Getting Started: Git for Data

REFERENCE
10 min read

Last June, I published a Getting Started: Version Controlled Database blog that quickly became Dolt's GitHub README. As I say in that blog:

Dolt started as a data sharing tool, "Git for Data". Dolt's original focus was implementing Git-style version control on tables instead of files to enable users to share data like they share code. DoltHub was a place on the internet to share Dolt databases. SQL was a bit of an afterthought. It worked but it was there to serve the data sharing use case.

As such, our Dolt README, Getting Started blog, and documentation all focus on the data sharing use case.

Well, now our Dolt README, Getting Started blog, and documentation all focus on the version controlled database use case. Our Git for Data Getting Started documentation feels a bit lacking.

Dolt is Git for Data! Our blog and documentation should hype that use case as well. If this blog goes well, our Git for Data Getting Started will look like this blog and you'll only be able to see how busted the old version was by looking at our docs Github repository.

Download Dolt

Just like Git, Dolt is a single program. It's about 68MB.
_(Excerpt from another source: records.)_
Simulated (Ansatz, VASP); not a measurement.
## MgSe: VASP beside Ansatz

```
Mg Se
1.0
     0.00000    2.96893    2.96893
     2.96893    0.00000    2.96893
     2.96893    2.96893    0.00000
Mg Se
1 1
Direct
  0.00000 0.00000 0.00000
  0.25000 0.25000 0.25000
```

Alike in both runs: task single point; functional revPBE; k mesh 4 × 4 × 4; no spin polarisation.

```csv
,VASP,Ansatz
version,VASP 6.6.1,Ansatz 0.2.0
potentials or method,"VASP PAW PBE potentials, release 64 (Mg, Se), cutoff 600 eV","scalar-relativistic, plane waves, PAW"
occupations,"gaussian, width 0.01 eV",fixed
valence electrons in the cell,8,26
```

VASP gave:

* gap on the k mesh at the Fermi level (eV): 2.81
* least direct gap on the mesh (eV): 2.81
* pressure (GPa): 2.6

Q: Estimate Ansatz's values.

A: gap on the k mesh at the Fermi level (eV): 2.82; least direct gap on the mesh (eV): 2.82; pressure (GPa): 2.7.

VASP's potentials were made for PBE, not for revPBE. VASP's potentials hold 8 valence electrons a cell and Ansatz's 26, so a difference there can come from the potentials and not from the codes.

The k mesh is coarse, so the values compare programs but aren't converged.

$ du -h /Users/timsehn/go/bin/dolt 
 68M	/Users/timsehn/go/bin/dolt

It's really easy to install. Download it and put it on your PATH.

Here is a convenience script that does that for *NIX platforms. Open a terminal and run it.

sudo bash -c 'curl -L https://github.com/dolthub/dolt/releases/latest/download/install.sh | sudo bash'

For the rest of this blog entry, I'm going to assume you are on a *NIX based system and use bash when interacting on the command line.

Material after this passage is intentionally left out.